So, bottom line, we are talking to be godlike. That’s a good bridge to Mephistopheles “Life’s golden tree” (Faust, Goethe)
Just follow the old proverb, and my cousin the snake, too: And then your likeness to God will surely frighten you!
Let’s talk about another "complex".
Penn lights a candle in his home and concentrates on its flame.

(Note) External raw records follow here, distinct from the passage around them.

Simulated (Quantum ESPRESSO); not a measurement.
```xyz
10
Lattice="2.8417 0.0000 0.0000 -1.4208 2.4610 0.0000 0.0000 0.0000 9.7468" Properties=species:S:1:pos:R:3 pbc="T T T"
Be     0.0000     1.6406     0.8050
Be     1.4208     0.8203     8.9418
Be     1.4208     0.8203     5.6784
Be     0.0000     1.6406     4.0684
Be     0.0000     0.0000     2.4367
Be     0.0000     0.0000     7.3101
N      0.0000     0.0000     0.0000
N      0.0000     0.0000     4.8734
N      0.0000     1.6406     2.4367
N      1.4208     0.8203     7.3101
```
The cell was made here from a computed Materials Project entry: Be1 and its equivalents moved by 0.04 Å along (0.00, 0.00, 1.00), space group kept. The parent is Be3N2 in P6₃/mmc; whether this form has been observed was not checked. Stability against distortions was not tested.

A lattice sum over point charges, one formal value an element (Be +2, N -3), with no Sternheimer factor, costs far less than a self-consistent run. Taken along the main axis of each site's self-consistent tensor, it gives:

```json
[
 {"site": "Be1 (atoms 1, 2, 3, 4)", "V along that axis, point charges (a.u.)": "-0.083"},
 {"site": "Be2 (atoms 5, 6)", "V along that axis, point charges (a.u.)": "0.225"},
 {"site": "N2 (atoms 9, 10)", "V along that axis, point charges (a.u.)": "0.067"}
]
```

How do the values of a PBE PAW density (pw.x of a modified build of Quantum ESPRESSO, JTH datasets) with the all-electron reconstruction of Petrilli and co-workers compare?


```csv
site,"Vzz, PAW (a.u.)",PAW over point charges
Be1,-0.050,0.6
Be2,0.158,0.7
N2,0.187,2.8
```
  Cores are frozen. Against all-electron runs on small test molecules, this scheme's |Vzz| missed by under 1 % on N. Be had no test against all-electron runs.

Would it be too much to approach this candle to the Lumia’s hypnotic flame like wavering movement that opens (with Penn’s voice) and closes the film? Bachelard devoted a book entirelly to The Flame of a Candle, with famous poetic considerations about its image producing and reverie stimulating powers (“un des plus grands opérateurs d’images”; “La flamme nous force à imaginer.”; “La flamme est un monde pour l’homme seul.”; etc), a work that Malick knew for sure. Did you noticed the way the camera is attracted by all the lamps in Waco, ex terior or interior? And how the ’50s narrative ends with the candle, like the architect had never left its vision, or, at least, had transported it in his mind? This candle has been understood as part of a ritual related to the architect’s brother death anniversary, but that seems to me only the pretext to light it.
Going through the “door” was for Penn’s character choosing the way of fire, the way of magma, the way of the volcano. Remember that the woman waiting for him on that door’s other side gives him “looks” just like that school girl to McCracken: “Next word is VOLCANO”, said the professor.
Bachelard would put this under the Empedocles complex: “In these circumstances the reverie becomes truly fascinating and dramatic; it magnifies human destiny, it links the small to the great, the hearth to the volcano, the life of a log to the life of the world. The fascinated individual hears the call of the funeral pyre.
For him destruction is more than a change, it is renewal.”
Bachelard shows, using Georges Sand as an example, that the fireplace enchantment is enough to evoke the volcano. If the reverie is strong enough, the candle as the same power:
As soon as the reverie becomes concentrated, the genie of the Volcano appears. (...) "Come, my king. Put on your crown of white flame and blue sulphur from which there comes forth a dazzling rain of diamonds and sapphires." And the Dreamer, ready for the sacrifice, replies: "Here I am! Envelop me in rivers of burning lava, clasp me in your arms of fire as a lover clasps his bride. I have donned the red mantle. I have adorned myself in your colors. Put on, too, your burning gown of purple. Cover your sides with dazzling folds." (...) In the heart of the fire death is no longer death. "Death could not exist in that ethereal region to which you are carrying me... My fragile body may be consumed by the fire, my soul must be united with those tenuous elements of which you are composed." "Very well!" said the Spirit, casting over the Dreamer part of his red mantle, "Say farewell to the life of men and follow me into the life of phantoms."
Maybe this will help you to understand the “shore of eternity”.